William Crawford writes, "Up front planning will help you get much closer to where you want to go, but iterative development, prototypes and a willingness to chop down trees (code) will get you to the best system in the most reasonable amount of time."
A year or so ago I got the refactoring religion in a big way, and I've been periodically tearing through my company's codebase dealing with the issues that had been put off for another day. It's an interesting activity the first couple of times, because, by definition, a refactoring means that the system works the same way when you're done as it did in the beginning. Of course, I usually cheat: I refactor when I suspect I might want to make changes in the future, and where the refactoring will make it easier for me to do that. I've even been known to break the cardinal rule of Doing It Right and refactor as I add new functionality, rather than before.

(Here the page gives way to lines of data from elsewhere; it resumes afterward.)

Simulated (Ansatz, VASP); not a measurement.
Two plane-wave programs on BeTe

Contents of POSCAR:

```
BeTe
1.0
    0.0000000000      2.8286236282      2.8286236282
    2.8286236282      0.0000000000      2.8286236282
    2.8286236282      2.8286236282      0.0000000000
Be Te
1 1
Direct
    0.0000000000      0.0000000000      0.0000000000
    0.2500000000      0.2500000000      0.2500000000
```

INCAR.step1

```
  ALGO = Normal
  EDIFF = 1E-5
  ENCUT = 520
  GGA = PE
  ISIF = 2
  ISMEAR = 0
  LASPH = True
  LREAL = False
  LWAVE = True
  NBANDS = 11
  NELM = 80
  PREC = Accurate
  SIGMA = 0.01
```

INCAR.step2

The interesting thing about refactoring in this case is that it's led the product in question towards a more self-consistent architecture than it would otherwise have had, even though I did a large amount of up-front design work on the current release, which is itself the fourth major iteration of the package (and presumably I'd learned a few things on Iterations 1-3). Of course, if I hadn't done the up-front design I wouldn't have had a stable framework to refactor in. If I'd built the system up function by function, I suspect the overall result might have been the same, but it would have taken longer to get the initial code working, and the refactoring process would not have been trivial (although one might say the whole fourth version was just a big refactoring of the third).